BEFORE anything else is said, they deserve the thanks of a grateful nation. Bernie Sanders, Martin O’Malley, even Lincoln Chafee: They are stepping up where others quailed, laying their bodies on democracy’s altar, saving their party’s nominating contest from resembling a presidential re-election in Kazakhstan.
But if they aspire to more than just holding Hillary Clinton below the 97.7 percent of the vote that Nursultan Nazarbayev claimed in his last trip to the hustings, her primary rivals will need more than courage. They’ll need a plan.
A little while ago, the plan for a not-Hillary candidate looked obvious: While Clinton played it safe and hugged the political center, her challenger would run hard to her left, channel the energy of the party’s grass-roots activists, campaign against the front-runner’s establishment instincts and her husband’s triangulating past.
This road map did not promise victory. (Only Hillary herself can stop Hillary from winning — and even then not without a lot of work.) But it promised, at least, a meaningful battle of ideas, and maybe even a chance to make things close in Iowa.
Since her official entrance into the race, however, Hillary has moved aggressively to shrink the space for that kind of battle. Her big policy statements — on criminal justice reform, immigration, and now universal voter registration — have all aligned her explicitly with the party’s activists, and to an extent many of them did not expect.
Her theory seems to be that the political center has moved leftward, and that mobilizing Democratic constituencies will matter as much in the general election as reaching out to swing voters; she may also be haunted, understandably, by memories of 2008. (There’s no reason to think she isn’t sincere in her new stances, but with the Clintons it’s always fair to analyze strategy before belief.)

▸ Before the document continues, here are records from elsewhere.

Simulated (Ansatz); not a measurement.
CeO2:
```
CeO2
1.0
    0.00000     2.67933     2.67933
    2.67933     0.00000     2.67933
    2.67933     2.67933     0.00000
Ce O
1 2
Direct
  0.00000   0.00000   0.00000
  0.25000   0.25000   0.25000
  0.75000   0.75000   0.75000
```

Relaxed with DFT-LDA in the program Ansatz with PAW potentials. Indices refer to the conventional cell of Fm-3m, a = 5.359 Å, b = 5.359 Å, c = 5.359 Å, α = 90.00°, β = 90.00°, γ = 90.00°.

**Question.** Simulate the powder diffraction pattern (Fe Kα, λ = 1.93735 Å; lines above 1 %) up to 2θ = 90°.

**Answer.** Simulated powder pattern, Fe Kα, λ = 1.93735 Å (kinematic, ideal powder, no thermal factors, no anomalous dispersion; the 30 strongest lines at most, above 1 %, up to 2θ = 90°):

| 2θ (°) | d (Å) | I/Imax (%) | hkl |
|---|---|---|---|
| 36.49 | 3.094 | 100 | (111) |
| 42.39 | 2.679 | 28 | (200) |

Whatever the motivation, this new positioning has made it even harder for the not-Hillarys to run against her. They can move further to her left (Sanders, in particular, won’t have trouble doing so), but then their campaigns will seem even more quixotic. And if Hillary stays committed to their major goals, the party’s activists will have clear incentives to just take her “yes” for an answer.
So what remains for our brave few, our band of brothers? Well, they can attack her as a latecomer, a flip-flopper, a fair-weather progressive. But such charges are rarely politically effective; if they were, Mitt Romney would never have been the 2012 G.O.P. nominee. At some level, voters know that they’re voting for the platform more than for the candidate. And the left, in particular, has philosophical reasons to be comfortable with flip-flops: If you think the Arc of History is bending toward your ideas, then it’s actually a kind of vindication when a politician bends your way.
Alternatively, our anti-Hillarys can focus on foreign policy, where her Iraq War vote helped doom her seven years ago. Here they’ll have a stronger case, since she probably remains more hawkish (see her role in our Libyan war for evidence) than her party’s dovish base.
But Clinton can find shelter by associating herself with the current president: She’ll just say (as she’s already saying) that she’s exactly as hawkish as Obama, no less and no more. If he escalates against ISIS, she’ll support it; if not, she won’t. Ditto Putin, Assad, you name it. This won’t protect her left flank fully, but so long as she’s hugging the president she’ll lose more left-wing intellectuals than actual progressive voters.
So all that really remains for her would-be challengers is to attack her ethics. There, at last, the anti-Hillary argument becomes an easy one: From the Nixonian style of her State Department operation to the way her family fattened itself on global tribute during her recent public service, her rivals can point to sins and misdemeanors that would have already disqualified a lesser candidate.
But will many Democrats really want to hear that argument? The advantage of making an ideological case against Hillary is that progressives can accept it — yes, she’s not as liberal as we would like, we’re glad somebody’s pressing her, and maybe we’ll cast a protest vote for them — and still feel O.K. about her inevitability and about voting for her in the general election.
The ethical case, on the other hand, is more personal, discomfiting, and easily repurposed by Republicans. So any time Hillary’s rivals offer those kinds of critiques, their audience will hear intimations of G.O.P. attacks to come. And since she’s almost certainly going to be the nominee, Democratic voters may not be particularly grateful for the foretaste; they may, instead, dismiss the men offering it for giving aid and comfort to the enemy.
In which case those men will still deserve our gratitude. Because then, at least, whatever happens in a Clinton presidency, her supporters won’t be able to say that they weren’t warned.